Re: BANANAFISH digest 109

K. L. Leunissen (Leunissen@wt.tno.nl)
Thu, 25 Sep 1997 15:15:02 +0200

>> We on the list have discussed Seymour's suicide many times, but perhaps we
>> could reinvigorate that discussion by looking at it in terms of this "dying
>> of the light" discussion.  Seymour was obviously not apathetic to life, but
>> was he perhaps troubled by his life of marriage, which he found "too happy",
>> that perhaps that life offered only a kind of stagnancy, a beatified
>>normalcy that drowned his spiritual vigour for life.

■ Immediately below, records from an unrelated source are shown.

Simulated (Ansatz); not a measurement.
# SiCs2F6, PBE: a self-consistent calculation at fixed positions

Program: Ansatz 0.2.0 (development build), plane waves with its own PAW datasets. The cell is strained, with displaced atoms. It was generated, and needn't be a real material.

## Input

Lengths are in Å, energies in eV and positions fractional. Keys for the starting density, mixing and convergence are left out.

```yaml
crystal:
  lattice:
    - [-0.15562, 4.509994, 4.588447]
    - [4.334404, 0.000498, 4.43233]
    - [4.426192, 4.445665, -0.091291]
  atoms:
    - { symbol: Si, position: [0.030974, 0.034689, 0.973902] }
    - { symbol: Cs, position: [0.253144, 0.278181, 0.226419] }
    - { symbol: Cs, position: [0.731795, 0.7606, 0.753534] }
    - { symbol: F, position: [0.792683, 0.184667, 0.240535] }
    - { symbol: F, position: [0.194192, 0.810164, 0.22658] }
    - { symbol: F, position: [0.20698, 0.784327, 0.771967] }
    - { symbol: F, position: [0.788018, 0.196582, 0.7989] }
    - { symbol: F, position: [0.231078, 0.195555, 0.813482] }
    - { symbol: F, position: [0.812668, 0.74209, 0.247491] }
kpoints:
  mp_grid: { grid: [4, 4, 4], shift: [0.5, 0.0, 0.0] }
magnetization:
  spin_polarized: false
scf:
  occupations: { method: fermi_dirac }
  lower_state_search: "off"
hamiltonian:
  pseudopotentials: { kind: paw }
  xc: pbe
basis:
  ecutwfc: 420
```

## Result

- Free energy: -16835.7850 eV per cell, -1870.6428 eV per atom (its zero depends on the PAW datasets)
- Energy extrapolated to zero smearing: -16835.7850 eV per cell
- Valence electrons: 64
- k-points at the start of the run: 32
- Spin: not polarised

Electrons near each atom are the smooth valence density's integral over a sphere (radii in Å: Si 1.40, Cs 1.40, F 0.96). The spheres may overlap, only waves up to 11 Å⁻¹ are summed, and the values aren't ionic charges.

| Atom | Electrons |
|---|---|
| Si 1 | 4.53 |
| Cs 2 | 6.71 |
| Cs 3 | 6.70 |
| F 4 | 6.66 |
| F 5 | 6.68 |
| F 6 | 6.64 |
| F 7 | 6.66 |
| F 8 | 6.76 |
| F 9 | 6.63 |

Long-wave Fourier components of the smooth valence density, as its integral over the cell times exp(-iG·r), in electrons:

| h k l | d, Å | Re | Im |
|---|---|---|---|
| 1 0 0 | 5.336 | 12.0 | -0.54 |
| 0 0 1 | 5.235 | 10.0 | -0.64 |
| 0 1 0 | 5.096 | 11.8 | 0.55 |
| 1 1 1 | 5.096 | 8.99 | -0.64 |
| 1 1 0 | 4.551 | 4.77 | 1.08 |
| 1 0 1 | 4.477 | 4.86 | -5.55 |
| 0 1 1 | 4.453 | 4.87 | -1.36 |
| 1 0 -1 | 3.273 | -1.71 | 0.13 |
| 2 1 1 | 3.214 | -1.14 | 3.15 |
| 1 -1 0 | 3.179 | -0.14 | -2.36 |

About Seymour's suicide, when I read the Bananafish story I had the strong
feeling that Seymour wasn't happy and certainly not too happy, as George
suggested in the previous digest as I believe does Paul later on (that he
would be at the height of his happiness). Even during the fragments in the
book that he was seemingly happy, at the beach, or playing the piano, I felt
there was an emotional detachment about him, where he doesn't want to get
too involved in other people. 

He wraps himself up in his bathrobe on the beach, only seems willing to talk
to the children in the story and even then does't seem to experience very
many emotions. The only (first hand) emotions that surface are when he gets
into the elevator, at which point he reminded me of Holden, telling the
woman in the lift that she should admit that she was looking at his feet.

As for his wife, I don't really feel so sorry for her. I know it's horrible,
waking up and seeing your husband's head blown away, but after the initial
shock at the horror of what happened, I think she could get her life back
together again pretty easily, go back to her parents, concentrate on what
kind of dress to wear to the funeral, what kind of food to serve, etc. She's
not intertwined with Seymour's soul, she wouldn't fall apart when she
realizes what's happened, she wouldn't want to die herself. 

Perhaps that's why he chose to do it there, he knew she could take it, and
that it would somehow be easier to wake up and find him gone and realize
that he was gone, as the sight of him would convince her quicker than any
narrated version of the suicide. It would also get her the attention that
she would need to get over it, people rushing to their bedroom, trying to
comfort her, somebody phoning her parents, her parents coming immediately.